Optimizing compiler benchmarks (part 4)

nbody - More optimizations

In the first part I showed some problems and possibilities of the B::C compiler and B::CC optimizing compiler with an regexp example which was very bad to optimize.

In the second part I got 2 times faster run-times with the B::CC compiler with the nbody benchmark, which does a lot of arithmetic.

In the third part I got 4.5 times faster run-times with perl-level AELEMFAST optimizations, and discussed optimising array accesses via no autovivification or types.
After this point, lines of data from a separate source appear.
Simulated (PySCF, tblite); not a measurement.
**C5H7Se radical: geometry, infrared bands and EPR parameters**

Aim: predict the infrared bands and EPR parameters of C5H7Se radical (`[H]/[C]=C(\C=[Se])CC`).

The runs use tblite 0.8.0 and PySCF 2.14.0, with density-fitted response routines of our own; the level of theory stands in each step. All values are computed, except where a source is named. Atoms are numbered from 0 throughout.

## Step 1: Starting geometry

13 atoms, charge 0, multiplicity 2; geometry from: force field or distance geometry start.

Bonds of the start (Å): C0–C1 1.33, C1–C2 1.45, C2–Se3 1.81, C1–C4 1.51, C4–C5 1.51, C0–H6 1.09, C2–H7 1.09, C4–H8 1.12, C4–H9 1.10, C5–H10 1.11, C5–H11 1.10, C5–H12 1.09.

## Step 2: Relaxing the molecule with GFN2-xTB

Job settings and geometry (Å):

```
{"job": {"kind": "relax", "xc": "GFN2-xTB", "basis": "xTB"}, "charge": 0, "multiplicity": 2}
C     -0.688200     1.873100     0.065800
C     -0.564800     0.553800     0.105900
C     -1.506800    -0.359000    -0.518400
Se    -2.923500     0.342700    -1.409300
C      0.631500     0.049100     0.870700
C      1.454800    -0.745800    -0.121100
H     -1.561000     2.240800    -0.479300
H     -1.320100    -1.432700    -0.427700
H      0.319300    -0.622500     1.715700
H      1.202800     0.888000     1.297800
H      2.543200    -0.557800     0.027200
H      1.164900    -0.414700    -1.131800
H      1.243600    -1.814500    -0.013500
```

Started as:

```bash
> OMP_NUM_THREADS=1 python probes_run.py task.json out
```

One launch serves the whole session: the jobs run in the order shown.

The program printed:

Optimising array accesses showed the need for autovivification detection in B::CC and better stack handling for more ops and datatypes, esp. aelem and helem.

But first let's study more easier goals to accomplish. If we look at the generated C source for a simple arithmetic function, like pp_sub_offset_momentum we immediately detect more possibilities.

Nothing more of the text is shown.